At a visit at Charles Heidsiecks cellars back in 2012 Björnstierne asked the cellar master at the time, Thierry Rousset, if there would be a comeback of ‘Champagne Charlie’ while we were sipping on a 1979. He smiled and said ‘time will tell …’ Well here we are!

Estimated reading time: 4 minutes

FROM CHARLES HEIDSIECK TO CHAMPAGNE CHARLIE

Throughout his travels, Charles Heidsieck embodied contemporary French glamour. With his distinguished charm and knack for business, he captivated America, becoming a prominent figure of fashionable society in just a few months. Thanks to his easy-going nature, elegance and breeding, Charles focused on making a name for himself and for his champagne. 

JOURNALISTS FOLLOWED HIS EVERY MOVE 

While American high society fought to invite him… and his champagne. The Americans dubbed him ‘Champagne Charlie’, a nickname soon popularized by a song. 

YEARS LATER

The House decided to create a Champagne Charlie cuvée in tribute to the audacity of its founder. 5 vintages exist: 1979, 1981 1982, 1983 and 1985. In addition to the quality of these wines, no longer available, the powerful heritage of the cuvée has assured the Charles Heidsieck legend.

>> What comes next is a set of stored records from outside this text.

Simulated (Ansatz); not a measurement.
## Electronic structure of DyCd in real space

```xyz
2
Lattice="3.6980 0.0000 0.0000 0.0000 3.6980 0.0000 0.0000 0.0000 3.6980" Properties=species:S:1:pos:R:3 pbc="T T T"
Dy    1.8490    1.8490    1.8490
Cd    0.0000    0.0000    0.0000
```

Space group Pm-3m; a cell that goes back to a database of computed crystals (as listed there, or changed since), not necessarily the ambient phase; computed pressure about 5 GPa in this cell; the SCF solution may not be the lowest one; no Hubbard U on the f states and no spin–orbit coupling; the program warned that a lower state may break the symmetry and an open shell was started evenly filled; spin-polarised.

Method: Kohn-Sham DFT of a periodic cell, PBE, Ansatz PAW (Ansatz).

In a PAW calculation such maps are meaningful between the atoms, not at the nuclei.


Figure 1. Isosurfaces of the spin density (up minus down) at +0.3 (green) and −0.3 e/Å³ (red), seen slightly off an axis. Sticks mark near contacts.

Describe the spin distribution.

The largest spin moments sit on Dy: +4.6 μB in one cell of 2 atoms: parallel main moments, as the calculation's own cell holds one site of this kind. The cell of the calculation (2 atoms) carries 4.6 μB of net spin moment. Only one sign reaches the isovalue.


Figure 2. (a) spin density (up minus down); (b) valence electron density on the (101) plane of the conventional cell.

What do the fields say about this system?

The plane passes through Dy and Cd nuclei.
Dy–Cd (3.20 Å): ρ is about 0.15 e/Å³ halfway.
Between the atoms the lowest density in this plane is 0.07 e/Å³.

source /charlesheidsieck.com/

mv Charles Heidsieck ‘Champagne Charlie’ [cellared in 2017]  

45 pn, 3 pm, 52 ch

TASTING NOTE by Champagne Club by Richard Juhlin ‘Oh, how we have longed for a new version of the legendary Cuvée Champagne Charlie! We were a little surprised that it was such a young base wine as Aÿ Pinot Noir from 2016 that will lead the new legend, but that is explained by the fact that the wine consists of 80% mature reserve wines down to 1996. The price tag is sky high, almost on par with old vintages by Champagne Charlie.

The wine is very young and nicely orchestrated with a youthful freshness together with a fullness in the fruit and a nice silky texture. The shades are small and many. Grilled citrus fruits, strawberries, peach and good chrysanthemum minerality. The mousse is exemplary and the wine is very well composed and developable. However, I am personally disappointed as I both expected an even higher level of quality and above all a much more typical house style. There is hardly anything here that I associate with great Charles Heidsieck and even less with Champagne Charlie.

Both the house style and the prestige champagne are usually the Olympus itself of beautiful champagne roasting. The coffee aromas and the roasted pine nuts together with nougat and orange chocolate and brioche are completely missing. I’m sorry to say, but this could just as easily have been a prematurely launched champagne from Veuve Clicquot or Thiénot. I understand that my good friend Cyril Brun did everything to recreate the deeply missed prestige heirloom, but Daniel Thibault had not been happy with the result. I hope that time gives me wrong and that the reductive roasted features will come with time, but at the moment I stick to Blanc de Millènaires which for half the money is clearly better.’